• leodoulton

The Operator, The Conductor, and The Dancer

An empty white void. Three figures walk in - Ortrud the Operator, Cal the Conductor, and Dancing Dave.


Ortrud wears a grungy hoodie and big ‘cans’ (radio headset with a microphone), Cal is dressed in a full tailcoat, and Dave is richly attired in the robes of a Noh dancer.


VOICE: Oi, you lot. Here’s the premise: all three of you lead large ensembles in different ways. Talk about it, because we’re bored of writing articles but thought this might be cool.


OPERATOR: It’s really not. I’m rewriting the next mechanic after the audience—


VOICE: Blah blah blah; get chatting.


CONDUCTOR: Umm… hi, I’m Cal, I’m a conductor—


DANCER: Gasp.


CONDUCTOR: Look, you have to wear this stuff for some gigs. I wave a stick and keep everyone in time together, and lead the interpretation of the opera’s music. What do you do?

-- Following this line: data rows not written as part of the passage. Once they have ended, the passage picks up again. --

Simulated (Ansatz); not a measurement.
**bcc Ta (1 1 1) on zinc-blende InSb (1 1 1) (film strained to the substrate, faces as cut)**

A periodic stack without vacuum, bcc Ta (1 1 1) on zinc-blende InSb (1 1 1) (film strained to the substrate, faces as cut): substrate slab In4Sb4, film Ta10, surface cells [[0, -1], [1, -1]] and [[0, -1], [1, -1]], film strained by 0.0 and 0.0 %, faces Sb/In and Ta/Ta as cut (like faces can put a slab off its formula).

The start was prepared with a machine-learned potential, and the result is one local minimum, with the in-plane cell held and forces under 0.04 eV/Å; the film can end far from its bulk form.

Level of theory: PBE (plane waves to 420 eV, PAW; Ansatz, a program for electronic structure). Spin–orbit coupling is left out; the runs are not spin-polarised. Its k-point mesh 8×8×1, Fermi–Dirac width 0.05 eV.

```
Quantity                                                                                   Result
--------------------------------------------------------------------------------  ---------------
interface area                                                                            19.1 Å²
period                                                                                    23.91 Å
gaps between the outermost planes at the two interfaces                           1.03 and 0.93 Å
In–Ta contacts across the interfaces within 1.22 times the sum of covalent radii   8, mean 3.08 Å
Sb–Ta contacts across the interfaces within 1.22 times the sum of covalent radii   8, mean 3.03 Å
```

DANCER: Dave. I’m a Noh dancer. In training, anyway. Ish. I did a few courses. I don’t need a conductor, ‘cos whatever I do with the dance, the chorus and instrumentalists follow time-wise.


OPERATOR: If we have to: I’m Ortrud. I’m an operator for an interactive show. I keep an eye on what changes the audience make, and make sure that the show’s scenario follows that. If the audience does something unexpected, I have to adapt things on the fly so their choices matter.


CONDUCTOR: Something… unexpected? They don’t clap between movements, do they?


OPERATOR: No, but they have been known to try and drop a nuclear bomb on Berlin.


CONDUCTOR: Gosh.


OPERATOR: It’s fun, really. Means they get to shape their own experience and feel like they’re the protagonists.


DANCER: But what if they’re there to see the craft of you and your team?


OPERATOR: Our craft is in making the audience have a rich world to play in. There are similar shows where the performers’ craft is showing a fixed, pre-prepared work, but they’re usually just immersive, not really interactive.


DANCER: Not sure how I feel about that. I like Noh because the repertoire’s mostly about 500 years old, and barely changes. But when you see a person really bring them to life - they lift their sleeve exactly there, maybe their mask is tilted just a smidge more there - it’s extraordinary.


CONDUCTOR: And while I have a bit more interpretative flexibility than that - I can set what tempi I choose, most of the time, and draw on how I feel about a piece’s mood and how to view the characters - I do still have to follow the score. I think the crowd would go rather nuts if I let them… take control. Do you really have no canonical works in your field?


OPERATOR: No.


CONDUCTOR: Sounds smashing.


OPERATOR: Though maybe you could draw a parallel with community rituals as a form where there are lead participants, and many more celebrants. If the celebrants do something unexpected, that’s where I step in.


DANCER: It’s still weird to me that you keep changing things. If I changed the piece, it’d be, well, it’d just be a mistake.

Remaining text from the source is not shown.